Sunday, February 14, 2016

Albert, and William A. Gay



Urban forms of slavery sometimes get less scholarly attention than those experienced on rural plantations. But in the cities and towns of the slave states enslaved men and women completed a plethora of tasks for their owners and leasers. Period runaway slave advertisements provide solid evidence of this fact.

In the above notice, slaver renter William A. Gay, who lived in Henrico County, Virginia, near Richmond, posted a $5 reward for the apprehension of Albert. Albert was owned by a Miss Pollard from King and Queen County, and served as Gay's ice cart driver.

On the morning of July 14, 1839, Albert apparently saw an opportunity for escape and took it. As the advertisement relates, Albert absconded with the horse that pulled the ice cart, leaving the vehicle in the roadway. Gay mentioned also that he had learned that the young slave man might be headed for the free state of Ohio. Gay, too, mentioned that due to Albert's departure, and apparently the separate issue of Albert's killing of Gay's mule, he could not long serve ice to his customers. Albert's agency of running away, stealing Gay's horse, and leaving him without a driver was a triple economic whammy on Gay. I assume that if Gay was not able to recover Albert, he would have had to pay Miss Pollard for the loss.

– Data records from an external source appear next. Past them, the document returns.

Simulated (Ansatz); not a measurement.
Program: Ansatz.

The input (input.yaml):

I do not know whether Gay recovered Albert or not. And while Albert's flight was surely a sting to Gay's pocket book (if only temporarily) it seems that Gay recovered. Gay was located in the 1840 census as the owner of five slaves; one boy, two men, a girl, and a woman. Gay also shows up in the 1850 census as a fifty-five year old farmer, owning $2300 in real estate. In addition, Gay had increased his slave labor force by two from his 1840 holdings to seven.